Conclusion: Portugal is shaking with a heavy load of its debt (principal + interest) for 2011 coming due over the next 3-4 months; this is combined with a credit rating downgrade this morning, and push backs on its austerity programs to narrow its high debt and deficit imbalances. Bailout cometh?

Positions in Europe: Long Germany (EWG); Short Spain (EWP)

As the spotlight returns to Europe’s sovereign debt and deficit issues, Portugal continues to melt. All the macro signals we follow suggest that Portugal will likely follow its peers Greece and Ireland and require a bailout to meet its fiscal imbalances.  The supporting evidence includes:

  • A hefty schedule of debt (principal + interest) that comes due in the months of March, April, and June (or ~ €16.1 Billion), accounting for nearly two thirds of its debt obligations for 2011 (or ~ €25.4 Billion).  So far the country has sold ~ €7 Billion in bonds of its €20 Billion target this year. (See chart below)
  • Portugal’s credit rating was cut 2 steps by Moody’s today to A3 (or 4 steps from junk), citing the country’s “subdued growth prospects” and “the implementation of risks for the government’s ambitious fiscal consolidation targets.”
  • Portugal’s Finance Minister Fernando Teixeira dos Santos acknowledged today that the country's current borrowing costs aren't sustainable in the medium and long term, according to the WSJ.

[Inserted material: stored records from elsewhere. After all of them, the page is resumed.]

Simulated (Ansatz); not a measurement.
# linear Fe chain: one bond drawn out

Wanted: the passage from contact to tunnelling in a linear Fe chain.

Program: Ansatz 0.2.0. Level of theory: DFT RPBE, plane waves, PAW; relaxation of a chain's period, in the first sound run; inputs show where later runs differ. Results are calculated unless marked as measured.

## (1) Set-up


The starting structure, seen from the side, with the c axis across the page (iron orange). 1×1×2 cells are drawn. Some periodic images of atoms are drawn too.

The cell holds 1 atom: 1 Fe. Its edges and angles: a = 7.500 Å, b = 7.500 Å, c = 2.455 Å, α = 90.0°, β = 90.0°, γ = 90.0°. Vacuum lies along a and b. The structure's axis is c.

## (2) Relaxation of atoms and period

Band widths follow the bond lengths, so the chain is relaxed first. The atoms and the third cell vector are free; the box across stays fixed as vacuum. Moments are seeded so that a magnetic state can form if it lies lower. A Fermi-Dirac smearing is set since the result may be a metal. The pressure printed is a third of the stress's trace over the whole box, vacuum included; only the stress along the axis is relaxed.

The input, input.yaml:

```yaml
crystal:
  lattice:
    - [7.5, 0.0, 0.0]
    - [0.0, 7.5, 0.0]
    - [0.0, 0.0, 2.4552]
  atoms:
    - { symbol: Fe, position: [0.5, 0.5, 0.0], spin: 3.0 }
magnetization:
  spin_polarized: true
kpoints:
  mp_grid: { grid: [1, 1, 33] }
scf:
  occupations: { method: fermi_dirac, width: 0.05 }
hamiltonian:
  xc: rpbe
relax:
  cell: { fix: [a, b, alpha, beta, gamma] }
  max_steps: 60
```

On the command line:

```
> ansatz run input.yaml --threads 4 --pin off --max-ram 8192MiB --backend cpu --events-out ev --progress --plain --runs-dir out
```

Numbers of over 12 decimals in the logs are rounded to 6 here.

Portugal Shakes on Debt Dues - port1

The combination of a substantial near-term load of debt payments due with a downgrade of its credit rating suggests that the yield premium to issue Portuguese debt will continue to push higher, making it harder to finance its near-term issuance, all of which increases the probability that the country asks for outside support. In an auction of 12-month treasury bills today worth €1 Billion, the average yield paid was 4.331%, up from 4.057% two weeks ago. 

And the risk management signals that Portugal is near asking for a bailout include:

  • Sovereign CDS suggests the risk trade is definitely “on”, and has been for over a year. Since a year-to-date low in Portuguese CDS on February 3rd at 389bps, CDS is up 30% to 507bps. Like we saw in the case of Greece and Ireland, when the 300bps level was violated to the upside, a bailout of the country came within weeks. Portugal broke out convincingly from the 300bps level in early September of last year. (See chart below)
  • Like CDS, the risk premium to own Portuguese debt is also reflected by the government’s 10YR bond, which shows yields increasing 100bps year-to-date. 

Portugal Shakes on Debt Dues - pfinal

Finally, PM Socrates announced late yesterday that opposition lawmakers’ resistance to additional budget cuts announced last week to meet deficit targets threatens a “political crisis”.  Socrates and his Socialist party, which does not have a majority in parliament, has put forward an overly ambitious target (in our opinion) to cut the country’s budget deficit from 9.3% of GDP in 2009 to an estimated 7% in 2010, 4.6% in 2011, and to the EU limit of 3% in 2012. The government issued austerity measures in late September 2010 that included a 5% wage reduction for public sector workers earning more than 1,500/month, a hiring freeze, and an increase in VAT from 21% to 23%. Now the government is calling for new austerity plans to control operational and administrative expenses.

Today Socrates said that the plan for the new cost cutting measures would be announced before the EU Summit on March 24-5 and acknowledged that if the new austerity measures are voted down in parliament, his government would likely face early elections.

Given the political consternation about the size and shape of its austerity program combined with the near-term forces of rising debt costs into a schedule of sizable payments coming due and estimated -1.3% GDP in 2011 (expect tax revenues to be down!), we think the probability of a near-term bailout in Portugal has greatly increased. We can’t be certain of the position Eurozone leaders will take on Portugal in the days ahead, especially ahead of the EU Summit on March 24-5, but we’d expect the market to continue to punish Portugal as uncertain surrounds the collision of its fiscal and political imbalances and near-term debt obligations.